One of the researchers has a master's degree in computer science, and I picked his brain a little bit about what software packages he likes to use. He prefers python to Perl (which I like) because python's research libraries are easier to use.

I took his recommendations to heart, and I've been tinkering around with the Anaconda python distribution with data I've gathered for another project I'm working on releasing very soon: Docket Dog. It's an Arkansas state court notification system. I used the data mining application Orange to perform some data visualization on the types of civil cases my dad and brother handle.

Arkansas Tort Case Length Analysis:

I took a look at over 98000 tort cases available electronically from the Administrative Office of the Courts for which I could calculate an end date. This is what the time frames look like:

Pendency of Arkansas tort cases in years. The scale is 20 years wide. Click to enlarge.

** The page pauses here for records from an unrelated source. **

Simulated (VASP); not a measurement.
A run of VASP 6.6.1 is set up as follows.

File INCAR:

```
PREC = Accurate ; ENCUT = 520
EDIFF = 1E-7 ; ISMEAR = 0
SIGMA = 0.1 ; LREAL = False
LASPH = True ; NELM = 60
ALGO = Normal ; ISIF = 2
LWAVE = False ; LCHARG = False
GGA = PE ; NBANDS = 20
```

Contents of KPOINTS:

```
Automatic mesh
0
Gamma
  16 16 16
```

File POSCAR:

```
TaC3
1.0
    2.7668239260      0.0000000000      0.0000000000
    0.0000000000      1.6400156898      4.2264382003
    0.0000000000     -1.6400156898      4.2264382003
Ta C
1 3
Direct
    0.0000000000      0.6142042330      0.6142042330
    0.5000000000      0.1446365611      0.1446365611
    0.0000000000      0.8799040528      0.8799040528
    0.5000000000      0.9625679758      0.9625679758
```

As you can see, civil court cases can take several years to resolve. We'll see what the averages look like here in a few minutes with another chart.

In the meantime, there are several interesting patterns that appear in this chart. For instance, on the first line for product liability cases, there are several vertical bands around 9, 12, and 14–16 years. I haven't looked into this, but I suspect each band probably represents a settlement of a specific type of cases, like Firestone exploding tire cases, Pinto exploding car cases, or something similar.

The declaratory judgment (dec action) line is notably shorter overall than the others. Again, I haven't researched this further, but I would expect this is due to the fact that dec actions don't involve juries and are usually about a specific question of law. For instance, lots of dec actions involve whether there is insurance coverage for a particular event or not (the hilarious Luther Sutter v. Dennis Milligan dec action notwithstanding). 

Now, on to the next chart. This is called a box chart:

Comparison of median Arkansas tort case values over the last 20 years. Click to enlarge.

This chart is broken up into quartiles. The light blue box represents 50% of all cases. So, 50% of motor vehicle collision (MVC) cases are decided within 2 years, with the median value being 1.6 years. (Median means the middle value; if there were 101 cases, for instance, the median value would be the 51st value). The average MVC case length is shorter at just over 1 year.

The dark blue lines represent maximum values, excluding outliers. The dots out to the right of the graph represent those outliers, which extend out to 20 years.

What's the bottom line? For 3/4 of tort cases, you can expect resolution to take at least 6 months to 3 years. Another quarter of cases take up to 4 years or so. And, there are always outliers that can take many, many years to reach ultimate resolution.

What questions do you have about this analysis?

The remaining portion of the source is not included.